By Brendan O'Hallarn

A study by researchers from Old Dominion University, the University of Hawaii at Mānoa and the NASA Jet Propulsion Laboratory demonstrate that the longest and highest-quality records of historical ocean levels may underestimate the amount of global average sea level rise that occurred during the 20th century.

In new research published in the journal Geophysical Research Letters, Ben Hamlington, assistant professor of ocean, earth and atmospheric sciences at ODU; and Philip Thompson associate director of the University of Hawai'i Sea Level Center, show how various processes that cause sea levels to change differently in different places may have affected past measurements.

The study, which uses NASA satellite data, finds that tide gauges may have underestimated the amount of global average sea level rise that occurred during the 20th century. The study concludes it is highly unlikely that global average sea level rose less than 5.5 inches during the 20th century, and the figure was likely closer to 6.7 inches.

"It's not that there's something wrong with the instruments or the data," said Thompson, lead author on the study. "But for a variety of reasons, sea level does not change at the same pace everywhere at the same time. As it turns out, our best historical sea level records tend to be located where past sea level rise was most likely less than the true global average."

Hamlington, who has collaborated with Thompson on many sea level rise studies utilizing this methodology, said the findings have important implications for ongoing sea level rise research.

"When taken in the context of the measurements made by satellites over the past two decades, an improved estimate of 20th century global mean sea level rise gives us a better indication of the magnitude of acceleration that might be occurring," Hamlington said.

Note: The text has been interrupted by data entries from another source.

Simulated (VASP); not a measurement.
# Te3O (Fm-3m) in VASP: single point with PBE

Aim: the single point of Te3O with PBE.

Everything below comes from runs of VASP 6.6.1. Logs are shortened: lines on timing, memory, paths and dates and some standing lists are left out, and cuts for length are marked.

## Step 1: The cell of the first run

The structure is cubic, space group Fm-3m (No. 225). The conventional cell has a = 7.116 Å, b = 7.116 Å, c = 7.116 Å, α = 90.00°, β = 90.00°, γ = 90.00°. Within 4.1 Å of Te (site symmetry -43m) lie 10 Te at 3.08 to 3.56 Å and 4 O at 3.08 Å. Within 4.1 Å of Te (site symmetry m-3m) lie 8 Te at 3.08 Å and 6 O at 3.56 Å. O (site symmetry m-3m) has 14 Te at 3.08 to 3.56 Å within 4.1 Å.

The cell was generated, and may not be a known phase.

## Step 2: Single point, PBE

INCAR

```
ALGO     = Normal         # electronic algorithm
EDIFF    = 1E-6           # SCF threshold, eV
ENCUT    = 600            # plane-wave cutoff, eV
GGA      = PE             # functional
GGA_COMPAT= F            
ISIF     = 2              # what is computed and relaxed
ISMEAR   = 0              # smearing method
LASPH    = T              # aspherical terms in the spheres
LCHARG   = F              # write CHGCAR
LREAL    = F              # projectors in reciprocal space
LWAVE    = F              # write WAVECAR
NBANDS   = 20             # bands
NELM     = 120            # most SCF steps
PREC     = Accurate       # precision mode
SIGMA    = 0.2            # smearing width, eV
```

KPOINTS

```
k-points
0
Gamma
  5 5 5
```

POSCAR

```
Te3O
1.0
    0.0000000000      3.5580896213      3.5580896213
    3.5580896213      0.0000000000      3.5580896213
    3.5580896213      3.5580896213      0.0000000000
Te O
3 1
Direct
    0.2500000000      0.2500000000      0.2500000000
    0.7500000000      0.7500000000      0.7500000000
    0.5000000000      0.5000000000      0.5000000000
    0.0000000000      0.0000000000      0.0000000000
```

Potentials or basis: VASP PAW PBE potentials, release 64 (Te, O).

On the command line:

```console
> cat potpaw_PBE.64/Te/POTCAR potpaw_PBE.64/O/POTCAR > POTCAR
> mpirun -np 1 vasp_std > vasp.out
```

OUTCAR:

One of the key processes the researchers looked at is the effect of "ice melt fingerprints," which are global patterns of sea level change caused by deviations in Earth's rotation and local gravity that occur when a large ice mass melts. To determine the unique melt fingerprint for glaciers, ice caps and ice sheets, the team used data from NASA's Gravity Recovery and Climate Experiment (GRACE) satellites on Earth's changing gravitational field, and a novel modeling tool recently developed at NASA's Jet Propulsion Laboratory.

During the 20th century, the dominant sources of global ice melt were in the Northern Hemisphere. The results of this study showed that many of the highest-quality historical water level records are taken from places where the melt fingerprints of Northern Hemisphere sources result in reduced local sea level change compared to the global average.

Furthermore, the scientists found that factors capable of enhancing sea level rise at these locations, such as wind or Southern Hemisphere melt, were not likely to have counteracted the impact of fingerprints from Northern Hemisphere ice melt.

These melt fingerprints and the influence of wind might have caused sea level rise to be overestimated in the past. Hamlington said this research demonstrates that is not likely, and allows for a minimum amount of global sea level rise to have occurred during the past century.

The full paper can be found HERE.

During the past seven years, Hamlington has been researching ways to better use satellite sensor data about sea levels. The data point to an overall rise in global sea level, but the rise is uneven in various regions of the world. He came to Old Dominion's Department of Ocean, Earth and Atmospheric Science in 2014, joining a multidisciplinary team of researchers studying the issue of sea level rise and recurrent flooding.

In 2014, the University was tasked by the White House to convene an Intergovernmental Pilot Project, which consists of a multi-stakeholder effort that seeks a whole of government, whole of community approach to sea level rise mitigation and adaptation.

In April 2016, Gov. Terry McAuliffe signed a bill creating the Commonwealth Center for Recurrent Flooding Resiliency, a joint venture of Old Dominion University, the College of William & Mary and the Virginia Institute of Marine Science which is envisioned as a one-stop shop for scientific, socioeconomic, legal and policy analyses to build Virginia's flooding resiliency.